Maison Martin Margiela
13 Rue de Grenelle, 7th
Nothing Martin Margiela turns out is particularly basic, but thanks to a muted palette and exquisite tailoring, everything is supremely wearable. The Belgian designer’s boots are always classic (if cerebral), and his jewelry is pretty cool, too. MM6, Maison Martin Margiela’s more reasonably priced line, just found a home on 22 place du Marché Saint Honoré in the 1st. There's another location in the 9th.
24 Rue de Sèvres, 7th
Japanese designer Tsumori Chisato cut her teeth working for Issey Miyake after she graduated from Tokyo's Bunka Fashion School in the '70s, though when she launched her line in the '90s, it was with an aesthetic that was undeniably her own. Though they’re frustratingly hard-to-find in the world at-large, Tsumori Chisato pieces are pretty unmistakable, and are a total siren song for anyone who isn’t sartorially timid. Vivid colors and patterns, intricate embellishments, and offbeat details are mainstays, along with slightly avant-garde cuts: While they look challenging on the hanger, they’re transportingly cool when on. (If you’re too shy for one of her dresses, test-drive one of her metallic patchworked wallets.) The Paris shop—her first location outside of Asia—is as wonderland-like as her clothing.
24 Rue de Sèvres, 7th
With a palette of muted tones, and pieces that look like they belong in a sand-washed cabin on the beach, Caravane is a useful resource for unfussy linens—both for the bed and the table. There are other locations in the 4th, 6th, 12th, and at Le Bon Marché.
Le Bon Marché
22 Rue de Sèvres, 7th
Though it's often (mistakenly) credited as being the first department store, there's no doubt that Le Bon Marché's founders, Aristide and Marguerite Boucicaut, were pioneers, particularly in a culture that so adamantly prizes specialty stores. Launched in 1838 as an extension of the Boucicaut's single market stall, it became a fixed-price department store in 1850 (before that, you would barter), moving into its sweeping, Art Deco home in 1867. While it's been expanded several times since (and now belongs to LVMH), it's still inarguably one of the most beautiful, large-scale shops in existence. Whether you're looking for Chanel, Louis Vuitton, Maje, or Iro, it's likely here: Along with lingerie, kids clothing, furniture, household essentials, and shoes and bags. The food hall, La Grande Épicerie, is pretty insane, offering an embarrassingly rich array of specialty products, from Fauchon macarons to Baltic smoked fish. Many visitors concentrate their buying power here in order to hit the spending level required for VAT.
82 Rue de Grenelle, 7th
Launched by the son of the founders of Bonpoint, Bonton is styled like a department store for minis: Heart shaped cushions, bedside lamps cast in the shape of geese, knitted rattles, strawberry-printed crib sheets, stationery, tutus, and toys mingle with the house line of solid (and adorable) basics. Beyond baby shower gifts and souvenirs for little ones back home, this is an excellent pitstop if you have kids in tow. After all, there’s an in-store hair salon and a retro photo booth. There are also locations in the 3rd, Le Bon Marché, and Galeries Lafayette.
7 Rue de Solferino, 7th
Stuffed animal taxidermy, carefully turned-out cribs, incredibly chic rocking horses, kids wallpapers you wouldn't mind hanging in your living room, and wooden toys galore round out the mix at this baby-themed newcomer. Even if you're not in the mood to ship a toddler bed back home, there's plenty of packable treasures to tempt.

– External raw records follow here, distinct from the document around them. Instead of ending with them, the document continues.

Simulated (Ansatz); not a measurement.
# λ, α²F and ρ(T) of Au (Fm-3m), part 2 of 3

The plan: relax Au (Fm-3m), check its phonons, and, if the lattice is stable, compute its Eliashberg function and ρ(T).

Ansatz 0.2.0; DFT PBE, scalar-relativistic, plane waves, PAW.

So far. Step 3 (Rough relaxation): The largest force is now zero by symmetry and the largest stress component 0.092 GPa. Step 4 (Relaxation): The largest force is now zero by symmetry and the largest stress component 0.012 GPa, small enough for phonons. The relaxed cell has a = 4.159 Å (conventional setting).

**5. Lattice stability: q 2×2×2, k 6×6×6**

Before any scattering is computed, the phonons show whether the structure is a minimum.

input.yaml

1 Rue Notre Dame de Nazareth, 7th
This spot offers an encyclopedic range of every modern home good line you could ever want for your newborn or toddler: Oeuf cribs, Norman Copenhagen mobiles, Tapis Hay rugs, and wooden Little Alouette toys.
Paul & Joe
64-66 Rue des St. Pères, 7th
Launched in the '80s—and named for owner Sophie Albou's two sons—this much-loved French brand traffics in a girly-meets-modern sensibility. We love the floor-skimming, floral-print gowns and flippy little skirts, which are great for both moms and their daughters.